129 R and Python visualization

Gilberto Garcia Perez

These are the R libraries that we will be using for plotting and intermediate tasks.

# Required R packages
library(tidyverse)
library(ggplot2)
library(vcd)
library(RColorBrewer)
library(GGally)

Correspondingly, these are the Python packages that we will use for plotting and intermediate tasks.

# Required Python libraries
import matplotlib.pyplot as plt
import numpy as np
import seaborn as sns
import statsmodels.api as sm

129.1 Introduction

This document aims to provide a quick reference guide for the different data visualization options available in R and Python, in a way that people familiarized with one of these languages can easily find the right syntax for making a specific kind of plot in the other language. In this manner, I hope experienced programmers may benefit from levering their knowledge in the other language to reduce their learning curve related to syntactic differences, as well as identify the limitations one encounters in the other environment.

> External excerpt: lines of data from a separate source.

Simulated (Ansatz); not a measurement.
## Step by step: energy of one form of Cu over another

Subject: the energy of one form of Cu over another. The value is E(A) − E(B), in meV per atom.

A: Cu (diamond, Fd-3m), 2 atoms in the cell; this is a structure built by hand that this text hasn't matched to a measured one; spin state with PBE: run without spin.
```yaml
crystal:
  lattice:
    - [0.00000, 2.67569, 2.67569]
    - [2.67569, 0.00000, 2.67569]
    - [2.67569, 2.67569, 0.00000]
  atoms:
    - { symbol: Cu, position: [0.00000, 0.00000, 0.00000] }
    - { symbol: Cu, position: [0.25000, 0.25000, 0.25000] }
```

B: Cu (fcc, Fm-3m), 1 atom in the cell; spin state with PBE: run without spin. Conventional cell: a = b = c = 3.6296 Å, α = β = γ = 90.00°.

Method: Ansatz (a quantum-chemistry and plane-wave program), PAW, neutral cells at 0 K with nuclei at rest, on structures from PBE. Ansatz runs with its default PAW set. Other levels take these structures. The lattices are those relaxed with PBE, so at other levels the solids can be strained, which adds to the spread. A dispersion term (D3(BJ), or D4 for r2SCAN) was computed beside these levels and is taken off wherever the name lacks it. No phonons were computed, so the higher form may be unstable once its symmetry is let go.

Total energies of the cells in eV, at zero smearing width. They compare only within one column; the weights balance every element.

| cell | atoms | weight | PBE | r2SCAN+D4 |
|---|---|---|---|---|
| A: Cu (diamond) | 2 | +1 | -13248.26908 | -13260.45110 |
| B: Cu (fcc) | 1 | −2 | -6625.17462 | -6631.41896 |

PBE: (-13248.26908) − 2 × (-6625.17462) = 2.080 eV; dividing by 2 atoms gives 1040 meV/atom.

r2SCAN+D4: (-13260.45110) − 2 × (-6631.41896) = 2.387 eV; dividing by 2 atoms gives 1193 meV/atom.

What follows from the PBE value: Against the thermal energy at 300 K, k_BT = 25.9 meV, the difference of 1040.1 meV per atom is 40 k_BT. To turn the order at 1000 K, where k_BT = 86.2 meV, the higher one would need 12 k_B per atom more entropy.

Given the widespread use of the ggplot2 library for the R Language, we will focus entirely on it, but the reader should know that the same plots can also be generated in Base R, although probably with a lot more work. In regards to Python, we will be making extensive use of two related packages, matplotlib and seaborn. The former is the most widely package used for plotting in Python, but the latter is improving everyday and it generates nice looking with a few lines of code, just as ggplot2 does in the R universe. Nonetheless, matplotlib is more suited for people who wish to control very specific aspects of their charts.

The list is not meant to be exhaustive, as there are many plots for which libraries do not exist in the other language to generate them. Of course, if needed, one can resort to base R or matplotlib to create them, but that would take many lines of code and it is out of the scope of this reference guide.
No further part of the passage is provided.